It seems to me that it must all come down to the Trinitarian nature of God. For if God were... mono- or duo-tarian, then man -- and the cosmos -- would appear much different than they do.

For example, if God is a radical monad, there is no one to love, nothing to know, no one to give back to, etc. You know the old gag:

But it was not good that this Godhead, the Most High, should be allone... Indeed, this old ombody's so philled with jehoviality, can't He create anamour?

Yes!

In fact, he can't stop (creating, loving, knowing, etc.).

12 comments:

Tony said...

"in fact, he can't stop,"

the crazy galoot. Maybe it's creation-envy that so pisses off the Left. How dare He create? He doesn't have our permission! Why, God is, is ... UNREGULATED!

Gagdad Bob said...

Another fellow sent me a chapter of his book called The Political Theory of Christ, which would seem to go to this general subject. I would say that the personalism alone of Christianity has very specific political connotations.

Anonymous said...

Tough stuff, but can be fun, for some to ponder. How does the 2D being know that the five circles (only known in such a place by their edges) which magically coalesce into one circular shape, is actually a 3D hand passing through its planar world? Why do people like elegant art so much? It doesn’t house, clothe, sex or feed us. Why’s the universe so multidimensionally, interconnectedly, beautiful when it should be random ugliness flying around? Why should we care when our own (physical) survival isn’t at stake? Could it be more than (physical) survival?

julie said...

I would say that the personalism alone of Christianity has very specific political connotations.

Yes, just so.

The idea of saints has been bouncing around my noggin of late. Essentially, how did the early Christians get the idea that there would be any point to asking a bunch of dead guys to pray for them? The answers lie within the gospels, of course: particularly the way that Jesus organized His posse and sent them out to work in his name, but there are clues elsewhere as well. In fact, it's more than a little sad that so much of modern Christianity rejects the whole idea outright as idolatry. We are meant to have a "personal relationship with Jesus," it is true, but even the most cursory look at the world in all its fractal levels shows hierarchies and organization such that it is perfectly natural also to interact locally with nonlocal operators. To do so is not to reject, replace, or disrespect God.

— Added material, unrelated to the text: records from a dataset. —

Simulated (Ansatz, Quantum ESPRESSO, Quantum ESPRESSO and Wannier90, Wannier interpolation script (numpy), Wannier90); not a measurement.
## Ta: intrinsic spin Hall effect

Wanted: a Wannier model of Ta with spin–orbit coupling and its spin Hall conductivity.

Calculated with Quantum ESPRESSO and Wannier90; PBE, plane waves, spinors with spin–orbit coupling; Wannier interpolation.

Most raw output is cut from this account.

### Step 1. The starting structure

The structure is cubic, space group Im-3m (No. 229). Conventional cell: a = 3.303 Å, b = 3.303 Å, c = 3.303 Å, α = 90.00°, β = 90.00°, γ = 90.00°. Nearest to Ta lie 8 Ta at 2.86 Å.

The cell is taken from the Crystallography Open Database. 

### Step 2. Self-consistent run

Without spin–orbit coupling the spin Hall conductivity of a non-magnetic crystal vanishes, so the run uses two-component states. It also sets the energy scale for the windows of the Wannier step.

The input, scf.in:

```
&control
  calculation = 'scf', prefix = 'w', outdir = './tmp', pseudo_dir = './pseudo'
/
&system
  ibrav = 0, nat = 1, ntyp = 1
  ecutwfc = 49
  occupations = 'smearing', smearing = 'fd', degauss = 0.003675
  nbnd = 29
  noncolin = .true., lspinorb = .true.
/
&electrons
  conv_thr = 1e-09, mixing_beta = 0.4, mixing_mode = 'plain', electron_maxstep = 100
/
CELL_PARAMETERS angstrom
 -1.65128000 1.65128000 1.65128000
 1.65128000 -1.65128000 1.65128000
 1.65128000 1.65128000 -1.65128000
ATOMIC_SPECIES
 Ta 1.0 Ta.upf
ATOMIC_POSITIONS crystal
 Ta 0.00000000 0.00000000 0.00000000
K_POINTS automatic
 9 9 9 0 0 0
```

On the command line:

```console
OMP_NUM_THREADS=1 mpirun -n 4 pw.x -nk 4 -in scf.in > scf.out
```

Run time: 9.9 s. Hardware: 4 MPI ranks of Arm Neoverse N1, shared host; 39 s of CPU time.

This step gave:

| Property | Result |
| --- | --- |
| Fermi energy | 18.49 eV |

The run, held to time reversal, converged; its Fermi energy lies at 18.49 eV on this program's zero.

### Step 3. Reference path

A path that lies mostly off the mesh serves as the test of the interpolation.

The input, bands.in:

Here's a phrase probably nobody has ever thought to say, at least not in recent memory: "Martin Luther, pray for us!"

Gagdad Bob said...

For a Christian, it should be absolutely no different from any other friend praying for you.

julie said...

Yes, exactly - and yet outside of Raccoons, Catholicism or Orthodoxy, I don't recall ever meeting a Christian who isn't outright creeped out at the idea of saints. Much less Mary!

Gagdad Bob said...

It's good to have local and nonlocal friends.

julie said...

Where would we be without them?

Tony said...

Am I the only one who thinks of saints along the lines of baseball heroes like Roberto Clemente? The spiritual athletes who went pro, the Michael Jordans playing in the eternal Supernatural Dome, etc.

Gagdad Bob said...

Yes, the spiritual Hall of Fame.

Anonymous said...

For a ghost, seems pretty real to me.

mushroom said...

Local and non-local, yep. I don't think it is any different than asking one of you to pray for me. I think the Prostestant rejection comes from taking too literally Paul talking of the dead as being asleep. Doesn't mean they are unconscious.